I have written a class to control mandatory input on an istream, based on the original idea posted there: https://stackoverflow.com/a/14331519/3723423 . It verifies and skips mandatory formatting chars, a little bit like with scanf(), but with a stream semantic:
int country; string phone;
cin >> mandatory_input(" ( + ") >> country >> mandatory_input(" ) ") >> phone;
The class is consistent with standard istream operations, setting failbit in case of non compliant input, and throwing exceptions if and only if exceptions(istream::failbit);
was set.
I have questions for improving error processing when class is used with exceptions:
Alternative 1: put error information in a static member. That's my current solution.

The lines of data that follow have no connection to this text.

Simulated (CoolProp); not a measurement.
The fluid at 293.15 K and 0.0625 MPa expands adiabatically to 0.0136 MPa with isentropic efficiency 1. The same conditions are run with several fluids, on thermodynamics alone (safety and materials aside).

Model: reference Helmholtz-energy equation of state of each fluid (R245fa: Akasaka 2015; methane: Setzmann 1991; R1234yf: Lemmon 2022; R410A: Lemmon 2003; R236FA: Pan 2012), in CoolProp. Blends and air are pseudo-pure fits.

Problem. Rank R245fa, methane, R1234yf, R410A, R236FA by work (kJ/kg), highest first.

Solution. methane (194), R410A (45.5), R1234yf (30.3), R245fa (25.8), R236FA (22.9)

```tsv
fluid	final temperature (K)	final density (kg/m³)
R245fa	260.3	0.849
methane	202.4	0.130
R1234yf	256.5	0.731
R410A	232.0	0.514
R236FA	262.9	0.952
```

Alternative 2: throw my own exception class derived from istream::failure
, with all information about error conditions. That would be the most elegant solution. Is there a way to throw my own exception AND set the failbit ? If I set failbit, an exception is thrown before I can throw my own. But if I don't set it, I'm not consistent with standard operations. (Edit: If I temporarily deactivate exceptions before I set faibit, the std exception is throws as soon as I reactiveate exceptions, again not giving me a chance to throw my own.)
Alternative 3: is it possible to set the error code that is thrown by standard exception when failbit is set ? Unfortunately, after having read about std::io_errc
and std::make_error_code()
, it's still not clear how I could make the failbit exception using my own error code.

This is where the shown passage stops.